HAYDN: Piano Concerti, Hob. XVIII Nos. 1-6, 8, 10 & 11 / Mélodie Zhao, pno; David Nebel, vln (No. 6); Camerata Schweiz; Howard Griffiths, cond / CPO 555 400-2
Having never heard Haydn’s piano concerti before, I thought I’d take a spin on this album of his complete output in the genre. I knew in advance that I’d have to put up with whiny straight-tone strings (it’s an addiction these musicians have as well as an affectation), but in sampling the album beforehand I liked what I heard of Mélodie Zhao: surprisingly powerful yet nicely-nuanced playing with both good phrasing and emotional commitment to the material.
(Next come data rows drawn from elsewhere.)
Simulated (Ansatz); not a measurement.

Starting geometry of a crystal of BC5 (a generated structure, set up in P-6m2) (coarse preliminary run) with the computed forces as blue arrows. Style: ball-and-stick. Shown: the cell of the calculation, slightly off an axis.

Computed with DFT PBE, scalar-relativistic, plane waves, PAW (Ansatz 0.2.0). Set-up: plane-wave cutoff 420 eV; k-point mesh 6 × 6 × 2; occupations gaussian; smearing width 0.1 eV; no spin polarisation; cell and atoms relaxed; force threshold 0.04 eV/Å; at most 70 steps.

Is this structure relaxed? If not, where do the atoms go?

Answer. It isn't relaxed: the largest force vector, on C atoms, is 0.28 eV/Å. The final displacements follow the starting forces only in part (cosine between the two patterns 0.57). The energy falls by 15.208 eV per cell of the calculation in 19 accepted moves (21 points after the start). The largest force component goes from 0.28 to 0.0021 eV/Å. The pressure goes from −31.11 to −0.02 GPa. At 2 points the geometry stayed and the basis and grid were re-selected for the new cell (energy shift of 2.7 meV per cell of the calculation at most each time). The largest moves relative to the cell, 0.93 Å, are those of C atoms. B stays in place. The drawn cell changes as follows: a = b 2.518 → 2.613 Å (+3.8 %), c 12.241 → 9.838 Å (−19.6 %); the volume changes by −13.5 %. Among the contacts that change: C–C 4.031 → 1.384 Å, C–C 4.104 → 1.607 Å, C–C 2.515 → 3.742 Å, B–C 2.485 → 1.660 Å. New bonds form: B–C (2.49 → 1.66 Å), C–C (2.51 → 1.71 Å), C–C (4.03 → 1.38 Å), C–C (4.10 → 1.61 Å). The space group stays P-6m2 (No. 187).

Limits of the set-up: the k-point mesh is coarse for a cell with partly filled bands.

The good news is that the music is indeed interesting and, yes, Zhao’s playing is all I expected it to be as well as having a certain suppleness that I liked very much. The bad news is that Camerata Schweiz is worse than the average straight-tone orchestra, and even the fine conductor Howard Griffiths could apparently not get much out of them. Their phrasing is so stiff and choppy that it actually works against Zhao instead of complementing her, and this is a serious defect in concerto performances where one ideally wants to hear ensemble and soloist on the same wavelength.
So I went a-hunting for good alternative performances. First I checked out the old recordings by Ilse von Alpenheim playing with Antál Dórati and the Bamberg Symphony. Von Alpenheim was almost as lively as Zhao, but is playing an earlier (more authentic) piano which has a much more limited range of dynamics—but she’s still quite good. The difference in the orchestral playing, however, was like night and day. Dórati, using a very reduced chamber orchestra, sings and bounces the music with a wonderful lilt, and interestingly, it is the orchestra that brings out the dynamics in the music that von Alpenheim either could not or would not play, so they complement each other very well.
Then there was pianist Sebastian Knauer with the Cologne Chamber Orchestra under Helmut Müller-Bruhl on Naxos. Here, too, the orchestra has a better tone and is more supple, but the tempi are just a little too slow and the orchestra doesn’t play very assertively. Knauer sounds about the same as von Alpenheim.
The problem is that von Alpenheim-Dórati only give you six of Haydn’s nine surviving piano concerti, Nos. 2-4, 9 and 11. Whoa! Did I say No. 9? Yes, I did: Hob. XVIII in G major…a concerto missing from the Zhao set. According to the notes, there are serious “doubts about its authorship” so it was left out. Interestingly, I did find recordings of concerti Nos. 1 played on the ORGAN by Helmut P. Tramnitz and No. 11 played on the piano by Jörg Demus, both with different orchestras and conductors on the same CD (Deutsche Grammophon 00028944507522) and these, too, were considerably livelier than Camerata Schweiz. Perhaps I should also point out, as noted in the header, that Concerto No. 6 is actually a double concerto for piano and violin, so technically this doesn’t count as a solo keyboard concerto.
But it’s really a shame. As this set continues, you appreciate von Zhao’s playing more and more with each movement you listen to—she has the full grasp of this music under her fingers, and clearly knows what to do with it—while appreciating the orchestra’s stiff, two-dimensional playing less and less. She might just as well have programmed the orchestral score into a computer and have that play behind her as to have these stiff cardboard characters spitting out notes like a machine, with little feeling and poor legato phrasing.
The music itself is clearly interesting if not the peak of Haydn’s output. All of the trademarks of his mature style are here, the playful exchange of ideas, the little unexpected twists and turns that delight as well as surprise you, but it is only Zhao who fully grasps all of this and brings it to fruition.
Thus I decided to post this review and not kill it. Mélodie Zhao deserves very high praise for her keyboard abilities and the way she re-imagines this music. I wish her well in her career and look forward to her future recordings. I just wish that CPO had chosen the orchestra and conductor more wisely.